Large-Scale Systems
These are the tasks of the largescale theme, as set forth in the 2009 MuSyC Proposal.

Cluster 6.2.1:   Software energy management
Task -- Extrapolation of future workload requirements
  • Provide application context and boundary conditions for how applications will exercise future systems
  • Extrapolate application requirements out to 2019. Provide models and analysis for the growth in data storage, compute, network, and other resources that future applications will require.
  • Contrast projected application requirements against technology trends to predict the changing system balance anticipated over the course of the next decade.

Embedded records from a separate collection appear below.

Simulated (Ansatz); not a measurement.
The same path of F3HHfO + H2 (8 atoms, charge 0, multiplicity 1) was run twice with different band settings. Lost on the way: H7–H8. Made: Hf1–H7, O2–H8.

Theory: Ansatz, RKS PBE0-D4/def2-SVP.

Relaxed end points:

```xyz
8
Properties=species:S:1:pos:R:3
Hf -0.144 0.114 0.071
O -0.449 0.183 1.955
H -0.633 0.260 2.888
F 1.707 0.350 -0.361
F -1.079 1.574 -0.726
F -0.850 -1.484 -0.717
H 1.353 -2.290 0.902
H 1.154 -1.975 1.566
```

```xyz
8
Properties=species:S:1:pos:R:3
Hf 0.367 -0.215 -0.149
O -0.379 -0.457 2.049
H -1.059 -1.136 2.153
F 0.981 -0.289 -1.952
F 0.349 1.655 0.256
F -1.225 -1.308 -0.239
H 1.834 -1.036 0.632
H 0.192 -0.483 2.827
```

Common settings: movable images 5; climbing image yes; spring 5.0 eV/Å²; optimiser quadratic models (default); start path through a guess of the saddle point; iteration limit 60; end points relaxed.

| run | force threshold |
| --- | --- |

Task -- Automated Modeling and Management of Energy in Managed Runtime Systems
  • Design automatic energy characterization methodologies for managed run-time systems in the context of Java Virtual Machine and .NET frameworks, enabling systems to construct energy models without any prior hardware knowledge.
  • Study component-wise profiling of applications based on run-time systems; design adaptive mechanisms and policies for run-time systems to fine-tune for efficiency based on application profiles
  • Implement interfaces between a run-time system and its host operating/virtualization system; devise mechanisms for coordinated energy management and provide automated techniques to generate optimized policies.
  • Demonstrate prototypes on servers that are a part of the BlackBox test environment.
    Cluster 6.2.2:   System management in multi-scale computing systems
    Task -- System level energy management
    • Develop software interface to sensors and actuators in data-center components. Monitor and model energy consumption across different system components while running realistic workloads. Compare the accuracy of performance and energy predictions to system measurements.
    • Design novel, proactive energy and thermal management algorithms capable of exploiting heterogeneous HW/SW architectures.
    • Develop distributed management policies that utilize information from individual VMs to guide the system-wide management.
    • Design cross-data-center energy management and workload allocation strategies. Understand how this affects the overall building management.
    • Deploy in a distributed data center container testbed connected with ultra-high speed optical links.
    Task -- Energy management via aggressive duty-cycling
    Task -- Managing Resilience
    • Devise an API for communicating an application’s requirements for arithmetic precision to the computing system and an error-handling API that allows an application to reason about an error that has been detected, attempt repairs if possible, and continue if feasible.
    • Explore the performance and energy tradeoff of multi-media extensions for pairing (or even TMR) to ensure correct arithmetic results versus using these same resources to maximize throughput and then checking the result.
    Task -- Balancing Energy and Resilience
    • Evaluate environmental event models, such as noise models, to assess their ability for relating to memory cell reliability measures for future silicon fabrication technologies.
    • Develop new environmental event models as necessary and evaluate baseline SRAM performance.
    • Characterize the trade-off space of temporal and spatial redundancy of resilient SRAM designs and develop a framework for resilient SRAM design.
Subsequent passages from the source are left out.